Farm Ireland
Independent.ie

Tuesday 17 October 2017

Parliament rejects bid to halve emission credits

Forestry can have the double impact of reducing emissions from the beef herd.
Forestry can have the double impact of reducing emissions from the beef herd.

Sarah Collins

The European Parliament has backed away from efforts to prevent EU countries using forests and grasslands to offset their 2030 climate targets.

In a vote last week, the Parliament rejected an earlier vote by environment committee MEPs to halve the number of credits for grasslands and forests that would enable countries to knock down their overall greenhouse gas emissions.

But they did vote in favour of an earlier starting date for calculating emissions cuts - 2018 instead of the 2020 proposed by the Commission - a move that would require Ireland to make extra efforts to curb emissions.

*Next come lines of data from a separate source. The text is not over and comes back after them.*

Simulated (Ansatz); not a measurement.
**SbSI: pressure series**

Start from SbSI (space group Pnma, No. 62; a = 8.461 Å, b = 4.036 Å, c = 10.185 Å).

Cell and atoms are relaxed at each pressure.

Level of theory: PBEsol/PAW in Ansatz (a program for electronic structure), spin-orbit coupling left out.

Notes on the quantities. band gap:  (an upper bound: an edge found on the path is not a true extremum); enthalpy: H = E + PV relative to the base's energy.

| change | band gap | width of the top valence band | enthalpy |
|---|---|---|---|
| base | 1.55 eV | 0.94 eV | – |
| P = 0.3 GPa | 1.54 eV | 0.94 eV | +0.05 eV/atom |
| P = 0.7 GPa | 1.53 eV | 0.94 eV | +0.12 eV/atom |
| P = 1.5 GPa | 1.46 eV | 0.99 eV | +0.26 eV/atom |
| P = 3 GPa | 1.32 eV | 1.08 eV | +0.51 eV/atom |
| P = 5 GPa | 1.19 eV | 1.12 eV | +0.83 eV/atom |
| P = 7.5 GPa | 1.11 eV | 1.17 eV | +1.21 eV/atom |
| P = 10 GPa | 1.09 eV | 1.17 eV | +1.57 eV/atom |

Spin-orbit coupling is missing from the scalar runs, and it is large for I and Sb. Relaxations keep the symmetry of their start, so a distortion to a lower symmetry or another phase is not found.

Most of Ireland's MEPs voted in favour of the report, except for Independent Luke Ming Flanagan, who voted against it, Fine Gael's Seán Kelly and Independent Marian Harkin, who both abstained.

Fine Gael MEP Mairead McGuinness said the vote was "of some help to Ireland" but that three-way talks between MEPs, EU governments and the Commission would be decisive.

"Agriculture will have to play its part," she said. "I hope we will end up in a situation that reflects the current difficulty [with] targets that were previously not achievable," she said of Ireland's 2020 targets, which the Government is not expected to reach.

Under the draft 2030 plan, Ireland is obliged to cut emissions by 30pc compared to 2005 levels in agriculture, transport, building and waste. Heavy industry is covered by the bloc's emissions trading scheme.

The target is part of a wider EU commitment to reduce emissions by 40pc by 2030 (in all sectors, including heavy industry) compared to 1990 levels. It is the EU's contribution to the international Paris climate accord, which was reaffirmed by EU environment ministers on Monday, who said it could not be renegotiated, as the US has requested.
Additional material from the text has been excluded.